In 2007, after the new Landcruiser had rolled out of Toyota’s factories with its 5.7-liter V8 engine and the resultant 381 horsepower and 401 pounds of torque, the company presented less than a dozen of the units to its sales offices in Ghana. Toyota Global was not sure that citizens of our highly indebted poor country could afford the new model’s sound-absorbing […]

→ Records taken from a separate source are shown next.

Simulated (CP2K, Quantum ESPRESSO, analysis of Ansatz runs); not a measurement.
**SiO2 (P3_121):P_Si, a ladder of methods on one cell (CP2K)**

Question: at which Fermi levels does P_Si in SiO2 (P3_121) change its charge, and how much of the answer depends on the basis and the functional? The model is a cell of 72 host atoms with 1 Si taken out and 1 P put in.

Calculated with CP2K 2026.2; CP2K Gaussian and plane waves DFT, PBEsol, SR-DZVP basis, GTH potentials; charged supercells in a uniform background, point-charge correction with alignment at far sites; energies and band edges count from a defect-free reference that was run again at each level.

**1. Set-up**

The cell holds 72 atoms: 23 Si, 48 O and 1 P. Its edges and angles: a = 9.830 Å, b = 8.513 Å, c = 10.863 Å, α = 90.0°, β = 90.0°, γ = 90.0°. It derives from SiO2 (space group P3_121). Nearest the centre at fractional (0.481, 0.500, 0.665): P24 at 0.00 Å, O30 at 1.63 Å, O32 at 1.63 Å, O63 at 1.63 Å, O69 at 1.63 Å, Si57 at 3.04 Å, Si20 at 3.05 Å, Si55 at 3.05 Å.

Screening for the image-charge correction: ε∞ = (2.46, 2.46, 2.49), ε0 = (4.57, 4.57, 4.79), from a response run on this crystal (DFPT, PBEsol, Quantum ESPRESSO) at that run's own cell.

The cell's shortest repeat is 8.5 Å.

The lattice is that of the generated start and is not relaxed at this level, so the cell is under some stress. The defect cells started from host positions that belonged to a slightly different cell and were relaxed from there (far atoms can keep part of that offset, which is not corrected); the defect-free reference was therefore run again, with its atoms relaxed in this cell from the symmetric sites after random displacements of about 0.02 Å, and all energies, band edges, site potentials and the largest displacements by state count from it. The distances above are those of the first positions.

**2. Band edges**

In 2007, after the new Landcruiser had rolled out of Toyota’s factories with its 5.7-liter V8 engine and the resultant 381 horsepower and 401 pounds of torque, the company presented less than a dozen of the units to its sales offices in Ghana. Toyota Global was not sure that citizens of our highly indebted poor country could afford the new model’s sound-absorbing and noise-cancelling luxury. The Ghana sales office wrote back to Global that they needed a dozen more, after only a month or so. That same year, they sold over 50 of the luxurious beasts. It wasn’t long before motorists on the Spintex Road begun to complain about V8s trying to run them off the roads. Every class one politician by year 2019 had begun to drive the enormous SUVs with illegal sirens and, as we speak, there are more than 680 Landcruiser V8s registered in Ghana. 90-percent of them belong to Ghana’s political class.

In 2016, President Akufo-Addo campaigned on a strong theme of incorruptibility. His vice-president exuded economic competence. As we speak, the President seems to have expunged the word corruption from all word processors in the Jubilee House pool of computers and the US Dollar is 5.90 to the Cedi. The Vice President’s voice on the correlation between a falling currency and incompetence can no longer be heard, except from excerpts of what he said about that correlation 5 years ago.

The NPP government has found itself at war with its citizens, winning against them in Ejura when Ghana Armed Forces personnel shot, killed and maimed 4 people protesting the earlier murder of a social media anti-government activist, and losing against them when Ghanaians angrily denounced and acerbically decried the payment of illegal cabinet-level salaries to the wives of the president and his deputy. The first and second ladies were forced to return the monies.

But the citizens vs. government conflict hasn’t yet ran its course. With renewed vigour, citizens are attacking the offer of car loans to Members of Ghana’s misbegotten Parliament when no one else in Ghana is able to acquire loans with the requirement to pay back only 40-percent. To add insult to injury, the MPs waived all taxes applicable to the importation of their cars. The total cost to the Ghanaian taxpayer is 31-Million USD. And teachers, when they demanded a 15% rise in salaries only got a 4-percent raise. The President had the steel-clapped cojones to declare that teachers cannot expect to be enriched in the teaching profession. His salary, by the way, is pegged at 40 times more than an average graduate teacher earns.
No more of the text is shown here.